Covenants Not to Compete in the Sale of a Business: Protecting Goodwill

Publication year1997
Pages31
26 Colo.Law. 31
Colorado Lawyer
1997.

1997, December, Pg. 31. Covenants Not to Compete in the Sale of a Business: Protecting Goodwill




31


Vol.26, No. 11, Pg. 31

The Colorado Lawyer
December 1997
Vol. 26, No. 12 [Page 31]

Specialty Law Columns
Business Law Newsletter
Covenants Not to Compete in the Sale of a Business Protecting Goodwill
by Jon-Mark C. Patterson, Joel M. Funk

A buyer purchasing substantially all of the stock or assets of a going business buys more than just hard assets. The buyer acquires a business that is up and running, with a whole that is generally greater than the sum of its parts. In most cases, substantial value exists in the business's base of established customers, reputation, and routines. The value of this "goodwill" is a significant part of what the seller offers, and the purchase price will generally reflect an appropriate allocation.1

Covenants not to compete protect the value of goodwill Consider this situation: what if a seller, after the sale enters the business premises and removes the equipment, inventory, or fixtures just sold to the buyer? This would be an unfair reappropriation of property. Now consider another situation: the seller opens up a new business near the business just sold, uses a similar name, and advertises to former customers. In this situation, the seller is trying to appropriate the goodwill of the business. The seller is, in effect, taking back a valuable asset sold to the buyer.

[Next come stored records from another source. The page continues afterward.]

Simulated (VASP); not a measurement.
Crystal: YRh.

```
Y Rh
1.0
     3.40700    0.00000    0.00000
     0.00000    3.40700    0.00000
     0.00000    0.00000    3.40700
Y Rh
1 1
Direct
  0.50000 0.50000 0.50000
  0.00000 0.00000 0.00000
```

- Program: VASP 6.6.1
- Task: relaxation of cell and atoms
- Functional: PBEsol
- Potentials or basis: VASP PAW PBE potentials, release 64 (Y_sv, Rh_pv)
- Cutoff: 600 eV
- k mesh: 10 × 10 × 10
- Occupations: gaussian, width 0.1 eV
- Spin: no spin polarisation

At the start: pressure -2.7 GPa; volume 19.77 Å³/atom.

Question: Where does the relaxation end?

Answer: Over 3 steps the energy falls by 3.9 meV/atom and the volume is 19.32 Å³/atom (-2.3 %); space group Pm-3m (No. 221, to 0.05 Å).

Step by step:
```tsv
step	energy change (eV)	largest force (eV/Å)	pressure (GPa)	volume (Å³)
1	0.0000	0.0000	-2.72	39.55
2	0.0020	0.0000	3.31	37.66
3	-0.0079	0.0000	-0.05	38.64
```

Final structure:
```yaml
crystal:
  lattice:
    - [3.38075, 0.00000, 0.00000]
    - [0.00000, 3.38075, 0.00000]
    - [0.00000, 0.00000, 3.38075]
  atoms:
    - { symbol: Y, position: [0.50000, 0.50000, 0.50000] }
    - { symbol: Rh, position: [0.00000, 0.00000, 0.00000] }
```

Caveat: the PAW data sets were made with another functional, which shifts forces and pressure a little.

To avoid these problems, a prudent business lawyer will counsel the buyer to require a covenant that limits the seller's rights to compete with the buyer after the sale. This article discusses the legal bases for, and some practical issues in, drafting and enforcing covenants not to compete.

Statutory Framework In Colorado

As a general rule, Colorado law prohibits covenants not to compete as unlawful restraints of trade. However, a Colorado statute enacted in 19732 follows the common law in allowing covenants incident to the purchase and sale of a business.3 CRS § 8-2-113(2) states:

Any covenant not to compete which restricts the right of any person to receive compensation for performance of skilled or unskilled labor for any employer shall be void, but this subsection (2) shall not apply to:

(a) Any contract for the purchase and sale of a business or the assets of a business[.]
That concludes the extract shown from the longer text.